The upper left corner of the window is, by definition, position 0,0.
Note that
.B curses
by convention gives positions as Y/X (row/column) rather than X/Y,
as is usual elsewhere.
.IP "\fB_maxy, _maxx\fR"
Width and height of the window.
.IP "\fB_begy, _begx\fR"
Position of the upper left corner of the window relative to the
upper left corner of the physical screen.

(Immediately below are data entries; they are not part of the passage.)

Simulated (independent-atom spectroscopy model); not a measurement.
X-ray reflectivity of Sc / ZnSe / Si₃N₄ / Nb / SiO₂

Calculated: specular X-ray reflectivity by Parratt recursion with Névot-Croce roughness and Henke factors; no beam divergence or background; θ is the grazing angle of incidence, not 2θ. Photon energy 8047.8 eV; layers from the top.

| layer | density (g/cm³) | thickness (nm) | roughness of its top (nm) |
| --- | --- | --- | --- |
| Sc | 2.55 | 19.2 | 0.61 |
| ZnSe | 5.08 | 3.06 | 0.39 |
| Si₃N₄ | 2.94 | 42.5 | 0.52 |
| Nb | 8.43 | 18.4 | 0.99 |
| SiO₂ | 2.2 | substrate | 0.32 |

For example, if the window's upper left corner is five rows from the top
of the screen and ten columns from the left, then
.B _begy
and
.B _begx
will be set to ten and five, respectively.
.IP "\fB_flags\fR"
One or more of the following flags, logically OR'd together:
.DS
\fB_SUBWIN\fR \(em Window is a sub-window
\fB_ENDLINE\fR \(em Right edge of window touches edge of the screen
\fB_FULLWIN\fR \(em Window fills the physical screen
\fB_SCROLLWIN\fR \(em Window touches lower right corner of physical screen
\fB_FULLINE\fR \(em Window extends across entire physical screen
\fB_STANDOUT\fR \(em Write text in reverse video
\fB_INSL\fR \(em Line has been inserted into window
\fB_DELL\fR \(em Line has been deleted from window
.DE
.IP "\fB_ch_off\fR"
Character offset.
.IP "\fB_clear\fR"
Clear the physical screen before next refresh of the screen.
.IP "\fB_leave\fR"
Do not move the physical cursor after refreshing the screen.
.IP "\fB_scroll\fR"
Enable scrolling for this window.
.IP "\fB_y\fR"
Pointer to an array of pointers to the character arrays that
hold the window's text.
.IP "\fB_firstch\fR"
Pointer to an array of integers, one for each line in the window,
whose value is the first character in the line to have been altered
by the user.
If a line has not been changed, then its corresponding entry in the array
is set to \fB_NOCHANGE\fR.
.IP "\fB_lastch\fR"
Same as \fB_firstch\fR, except that it indicates the last character
to have been changed on the line.
.IP \fB_nextp\fR
Point to next window.
.IP \fB_orig\fR
Point to parent window.
.PP
When
.B curses
is first invoked, it defines the entire screen as being one large
window.
The programmer has the choice of subdividing an existing window or
creating new windows; when a window is subdivided, it shares the same
.I curscr
as its parent window, whereas a new window has
its own
.IR stdscr .
.SH "Multiple Terminals"
Some applications need to display text on more than one terminal,
controlled by the same process.
.B curses
can handle this, even if the terminals are of different types.
The following describes how
.B curses
output to multiple terminals.
.PP
All information about the current terminal is kept in a global
variable \fBstruct screen *SP\fR.
Although the screen structure is hidden from the user, the C
compiler will accept declarations of variables which are pointers.
The user program should declare one screen pointer variable for
each terminal it wishes to handle.
.PP
The function
\fBnewterm()\fR
sets up a new terminal of the given terminal type that is accessed via
file-descriptor \fIfp\fR.
To use more than one terminal,
call \fBnewterm()\fR for each terminal and save
the value returned as a reference to that terminal.
.PP
To switch to a different terminal, call
\fBset_term()\fR.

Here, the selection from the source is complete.